It was during my service in the South African army that I finally became friends with one and, over time, managed to get an insight into their psyche.

Before then, they seemed to be obstinate, narrow- minded, ignorant of the wider world and worse, to my way of thinking – proud of their ignorance.

Today, the few friends I have are ALL Afrikaners.

Through them, I began to understand who and what they were, as well as how to deal with this unique cultural group.

Through them, I distilled the core values of the Afrikaner, which, put in their language, are Land, Volk, Kerk. This trinity explains everything – they have an almost mystical connection with the soil of South Africa, which in turn defines to a large degree their national character and motivated the covenant they made with their Lord.

Like other peoples, they've endured dispossession, harassment, genocide and ethnic cleansing.

It's no surprise they value their identity and language, and fight continuously to keep their cultural identity alive in the face of subtle but determined efforts to denigrate and wipe it out.

To this end, the establishment of Afrikaans schools and universities is logical and, as viewed by many of them, necessary.

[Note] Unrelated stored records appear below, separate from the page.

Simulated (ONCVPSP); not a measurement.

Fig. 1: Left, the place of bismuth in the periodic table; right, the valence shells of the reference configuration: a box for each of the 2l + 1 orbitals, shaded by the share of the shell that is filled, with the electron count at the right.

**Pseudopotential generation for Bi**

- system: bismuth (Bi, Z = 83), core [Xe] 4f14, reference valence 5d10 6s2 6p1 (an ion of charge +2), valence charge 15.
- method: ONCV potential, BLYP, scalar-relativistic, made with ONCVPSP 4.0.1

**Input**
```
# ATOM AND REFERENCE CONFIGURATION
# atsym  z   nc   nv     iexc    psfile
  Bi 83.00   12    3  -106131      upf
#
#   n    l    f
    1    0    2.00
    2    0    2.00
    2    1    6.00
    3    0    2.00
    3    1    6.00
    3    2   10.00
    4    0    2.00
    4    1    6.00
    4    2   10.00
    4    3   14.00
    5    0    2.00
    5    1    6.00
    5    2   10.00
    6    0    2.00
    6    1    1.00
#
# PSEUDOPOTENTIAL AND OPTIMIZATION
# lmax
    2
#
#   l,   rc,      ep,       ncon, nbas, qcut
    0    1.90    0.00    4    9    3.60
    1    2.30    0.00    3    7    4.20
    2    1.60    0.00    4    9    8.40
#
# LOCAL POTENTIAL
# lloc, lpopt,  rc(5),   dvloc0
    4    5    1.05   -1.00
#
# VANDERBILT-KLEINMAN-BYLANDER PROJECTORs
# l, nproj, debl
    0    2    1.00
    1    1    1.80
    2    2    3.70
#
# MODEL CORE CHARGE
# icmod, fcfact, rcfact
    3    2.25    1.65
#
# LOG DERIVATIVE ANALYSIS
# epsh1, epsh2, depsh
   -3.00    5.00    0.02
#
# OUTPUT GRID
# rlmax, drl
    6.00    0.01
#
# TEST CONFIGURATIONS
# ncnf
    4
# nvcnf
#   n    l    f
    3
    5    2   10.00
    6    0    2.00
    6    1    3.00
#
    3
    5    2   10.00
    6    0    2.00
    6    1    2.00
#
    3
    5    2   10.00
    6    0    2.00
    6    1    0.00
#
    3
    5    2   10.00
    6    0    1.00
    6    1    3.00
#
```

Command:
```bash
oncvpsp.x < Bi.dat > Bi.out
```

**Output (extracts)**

Furthermore, it is a recognised constitutional right the Afrikaners are entitled to as much as Zulus, Vendas or Xhosas, and its exercise cannot be used as justification to call a university "Hooligan of the day" simply because they choose not to teach in English.

If you want to study at Todai, then bone up on Japanese, because it's not up to the university to teach in your language – you MUST be fluent in the one it uses.

I don't speak die taal very well, and some of the blame is mine.

Because of that, not studying at an Afrikaans-medium university is a matter of inability on my part, not of discrimination on the part of the university – something the fools who were rejected ought to understand.

Then again, a university's choice to teach in Afrikaans is less important than why the government hasn't done anything to create Zulu, Xhosa or Sotho language-based universities over the 18 years it has governed this country, and what it plans to do about it in the future.

Given its efforts at wrecking the education system, perhaps the "Hooligan of the day" award ought to be given to the state, not the founders of Academia.